With at least two games left, here's what we still want to know.

Jerome Miron-USA TODAY Sports

The Mavericks have now lost twice to the Thunder in their first round series, both by huge deficits. If it wasn't clear, those games made it pretty obvious: there's a massive talent disparity between the two rosters, and there's only so much Dallas can do to make up that gap. Now down 2-1, the uphill climb for the Mavericks has only grown steeper.

Still, there's at least two games left in this series, one at each team's home arena. These are the important questions that still matter for the two teams during the final days or week.

1. Can the Mavericks find shotmaking somewhere? Anywhere?

This season, the Mavericks finished the season scoring 104.8 points per 100 possessions, a surprisingly good mark (No. 10 in the NBA) despite their up-and-down play and end of the year style switch that emphasized defense out of necessity. In three games against Oklahoma City, their offensive ratings have been as follows: 70.4, 92 and 104.7 -- all four below average, and the first two significantly so.
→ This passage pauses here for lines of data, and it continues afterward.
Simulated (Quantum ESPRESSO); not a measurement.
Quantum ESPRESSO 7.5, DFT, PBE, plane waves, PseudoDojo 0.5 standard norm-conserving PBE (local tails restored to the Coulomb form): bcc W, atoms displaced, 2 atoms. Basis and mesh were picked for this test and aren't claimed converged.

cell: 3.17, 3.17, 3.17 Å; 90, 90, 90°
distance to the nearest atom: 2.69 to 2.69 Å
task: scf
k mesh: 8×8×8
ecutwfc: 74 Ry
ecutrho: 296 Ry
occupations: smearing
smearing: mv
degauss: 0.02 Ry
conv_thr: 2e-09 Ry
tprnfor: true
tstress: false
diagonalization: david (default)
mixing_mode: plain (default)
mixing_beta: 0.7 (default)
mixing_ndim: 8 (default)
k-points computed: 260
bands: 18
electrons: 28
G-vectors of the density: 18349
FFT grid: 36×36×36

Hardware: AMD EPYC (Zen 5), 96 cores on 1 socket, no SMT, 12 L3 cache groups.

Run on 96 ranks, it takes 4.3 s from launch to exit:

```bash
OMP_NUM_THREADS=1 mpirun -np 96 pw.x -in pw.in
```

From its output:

To win another game in this series, whether it's Game 4 or 5, I believe the Mavericks will need to score with an offensive rating around 110 or so. Dallas held Kevin Durant and Russell Westbrook down once, but Durant's 7-of-33 shooting was the worst performance of his career and Westbrook's wasn't much better. That won't happen again. Dallas can limit Oklahoma City, but they can't completely shut down two of the players who are considered the NBA's top five or six. To beat them, they'll have to outscore them.

It's not immediately clear where the scoring would come from. Perhaps a surprising 15-point outing from David Lee would help, or J.J. Barea rediscovering that outside shooting stroke that was so dangerous as the Mavericks pushed back into the playoffs despite seeming dead. The other answer is a throwback Dirk Nowitzki performance, but to do that, Carlisle must solve the more-complicated-than-you-might-think dilemma of how to get him more shots. Either way, this is Dallas' challenge.

2. Will the Thunder role players chill out?

To get the Thunder down in the 100-point range, where Dallas could conceivably outscore them, the Mavericks need to get some luck. The non-Durant Thunder can't shoot 12-of-18 from behind the three-point line with Dallas retaining a realistic chance of winning. Dion Waiters and Enes Kanter can't combine for 44 points. Part of this is on Dallas, but part of this is these guys returning to the mean.

3. Does Williams have any reason to play?

Be honest: if you're Deron Williams, would you return to this series? To return means to play through excruciating pain from a sports hernia, one that limits what he's able to do on the court. In Game 2, Williams came back and played a huge role in the upset win. As Carlisle said, the Mavericks couldn't have won without him, not without his hot start to begin the game and overall will to win that carried over to the rest of the team. But Dallas isn't going to win this series. Everyone knows that even more so than they did before thanks to the Thunder's second thrashing of the Mavericks in three games. Why wouldn't Williams just end his season on that Game 2 high?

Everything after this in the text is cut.